In a third attempt at curbing speculative Ellis Act evictions by opportunistic investors, state senator Mark Leno is introducing a bill this session, similar to one that failed to pass last year. The proposed bill, Senate Bill 364, would make Ellis Act evictions illegal in buildings whose ownership has changed in less than five years, as Socketsite reports.

Pushback last year came from the real estate lobby and from senators from Southern California who had little sympathy for San Francisco's current housing woes. Nonetheless, Leno managed to get the previous bill passed in the Senate last May, only to have it get killed in an Assembly committee by a single vote. Perhaps through some backroom negotiations, Leno believes he can get it through this time around, in a third-time's-a-charm final salvo — another similar bill was proposed back in 2007.

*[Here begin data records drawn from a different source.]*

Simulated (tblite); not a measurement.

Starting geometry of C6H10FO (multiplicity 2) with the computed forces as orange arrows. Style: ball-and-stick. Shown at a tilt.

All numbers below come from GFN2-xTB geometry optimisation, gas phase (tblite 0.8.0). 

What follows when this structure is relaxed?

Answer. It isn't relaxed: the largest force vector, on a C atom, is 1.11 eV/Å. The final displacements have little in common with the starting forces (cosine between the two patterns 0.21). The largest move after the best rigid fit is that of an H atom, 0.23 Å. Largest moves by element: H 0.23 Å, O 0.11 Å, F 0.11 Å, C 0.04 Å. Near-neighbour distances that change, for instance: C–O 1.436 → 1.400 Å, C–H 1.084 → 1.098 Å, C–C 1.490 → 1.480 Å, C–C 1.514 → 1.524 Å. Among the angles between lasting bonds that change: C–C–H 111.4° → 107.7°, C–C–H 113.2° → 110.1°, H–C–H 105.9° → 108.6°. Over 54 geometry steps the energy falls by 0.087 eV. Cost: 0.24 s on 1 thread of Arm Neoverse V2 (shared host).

Leno's effort at the state level comes as Supervisor David Campos local ordinance concerning Ellis evictions remains in a legal limbo. Campos's law mandated huge payouts to evicted tenants equivalent to two years of rent in a similar, market-rate unit, and a federal judge ruled that law illegal and unfair to landlords back in October. That decision is being appealed, however Campos has already backtracked with some amended legislation that caps Ellis payouts at $50,000.

And meanwhile, as 48 Hills reported, the number of Ellis evictions in the city dropped dramatically in the second half of 2014 — likely because of the feared costs associated with Campos's law, and perhaps because of various tenant protests.